Notes on: Denzin, N. (2000) Ethics in the Academy. International Journal of Politics, Culture and Society 13(4) 673--81

Dave Harris

[This is actually a review of a book charting the relationships between Gerth and Mills as they produced their famous collaborative publications. Denzin bumps into real academic micropolitics which he deplores, provides a dark side to collaborative writing, uses Goffmanian terms to describe stances, and proposes anaive utopian solution. These are the bits these notes emphasise]

This is a 'painful story' of the 'conflicted, strained, at times deceitful relationship between Hans Gerth and C Wright Mills' (673). The book offers an initial Weberian model of academic careers, reputations, collaboration and ethics, where institutionalised science selects people for career paths, requiring a balance between personal ambition which raises doubts about honesty, and diffidence. However, it is sometimes possible to violate these ethics as in this case.

The letters exchanged between Gerth and Mills 'revealed a backstage, private side of their academic relationship'. The two famous books they produced 'present another version of these textual selves' and there is also a mythic Gerth and Mills as intellectual heroes [Denzin himself once saw Mills like that]  The public and mythic personas are seriously challenged by the book, for example Mills was 'quite manipulative in his relationship with Gerth'. The analysis provides 'a close reading of the institutional, moral, and interactional practices that shaped academic conduct in one historical moment', in revealing how members of 'sociology's emerging power elite did collaborative scholarly work'.

Themes in the 'sociology and cultural intellectual life' include: 'the place of power knowledge in… collaborative relationships; the dynamics of collaboration, including competition over credit and… precedence…; the use of collaboration as a vehicle of self-promotion; the place of deceit and concealment in the production of academic reputations; the importance for academic careers of third parties, such as publishers, editors, and influential colleagues'. The book pursues 'a grounded theory analysis of the archives'

Overall we see that 'an ethic of academic career management turns on a set of dramaturgical practices that specify acceptable goals, interactional practices, and ways of concealing information and intentionality'. Academic ethics might be based on idealism or complete cynicism. There were differences between Gerth and Mills, and 'each felt that certain goals justified certain means'. Both pursued self-interest and 'engaged in practices of deception and concealment. Each used powerful colleagues and associates to obtain desired goals. In more than one instance, they collaborated on tactics to manipulate colleagues, editors, and publishers' (675)

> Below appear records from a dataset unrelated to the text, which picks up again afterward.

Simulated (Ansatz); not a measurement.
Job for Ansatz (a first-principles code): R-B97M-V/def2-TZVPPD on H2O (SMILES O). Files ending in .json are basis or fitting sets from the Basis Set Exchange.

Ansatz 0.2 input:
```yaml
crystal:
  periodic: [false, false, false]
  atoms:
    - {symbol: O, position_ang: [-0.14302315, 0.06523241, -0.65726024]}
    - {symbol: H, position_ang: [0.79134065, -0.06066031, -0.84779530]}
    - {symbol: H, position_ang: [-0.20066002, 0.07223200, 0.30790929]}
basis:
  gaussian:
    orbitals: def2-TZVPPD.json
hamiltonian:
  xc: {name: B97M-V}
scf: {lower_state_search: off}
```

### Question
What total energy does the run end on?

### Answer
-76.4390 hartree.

[details follow]. Gerth was the translator, but he needed help in editing and correcting his translations. Mills was the one who targeted publishers and submitted manuscripts both to the publishers and key academics including Merton and Shils: Shils later objected that his own translation of Weber had been plagiarised. They illegally held contracts with two publishers at once. They both worried about the impact on their careers. Mills seem particularly contemptuous of critics including Shils: '"who the hell does he think he is anyway? We both taken enough shit off little people not to be fucked out of something that is ours by pseudo-monopolists"' (677). They later quarrelled about how to be depicted as authors, and fell out — e.g. Gerth threatened to expose Mills as an impostor (678). Gerth had 'enormous intellectual capital' while Mills had 'considerable social capital' in the form of reputation and connections. The example shows how 'the ethics and pragmatics of science (and the academic life) are complexly intertwined' and can be 'incompatible' (679). Both Gerth and Mills 'deceived the editors' in various publishers companies and 'operated "below the surface of official ethical rules governing conduct in academia and academic publishing"'. In co-authorship, academics can 'receive credit for work they did not do' despite the practice that the order of names reflects the person who does the most work: 'this ethic is often violated'. It is even possible that fraud was involved — 'or is the absence of fraud merely a dramaturgical illusion'?' Success 'in the Academy works back and forth between opportunism and truthfulness, or at least the illusion of truthfulness' (680). 'Collaboration is a site where class, status, power, gender, and race intersect. This is a place where self-promotion can occur'. Academic publications become commodities circulating within a 'capitalistic economy' which 'allocates rewards, status and prestige to successful players… Ethical norms... can be manipulated, based as they are, on secrecy, deception, and illusion.

The traditional ethical practices of the Academy 'worked against women and persons of colour', and required conformity to its norms — 'publication thus functions as the measure of successful assimilation'. The ethical scheme 'is based on an individualistic, rational, utilitarian calculus… embedded in codes of ethics, which are administered by institutional review boards'. They're supposed to protect human subjects and seek out fraud in fabrication, although they say little about relationships between faculty and students and are 'primarily silent on collaboration' except that recognition is still measured in terms of 'the individualistic, utilitarian model' with the consequence that there is 'the potential of introducing conflict and competition into the collaborative relationship'. For utilitarianism there can be 'no communal or collective publications', none which 'refuse to name specific authors', none which embrace 'communitarian, feminist, or multiracial, postcolonial perspectives' (681). We can only 'imagine a version of the Academy where things are done differently. And in that utopia collaboration would be a different thing'.

As it is academic heroes are usually tarnished — Sartre, Heidegger. We also need to ask 'where is the author?'. Is there [a nice] one outside the text — but 'nobody stands outside the text. We only know these men through the words they wrote' [not quite the same point] and when we reread the texts we can come across other meanings.

'This is a valuable reading, for it takes us into the backstage regions of the Academy; it shows us just how ugly things can be. And this is sad'.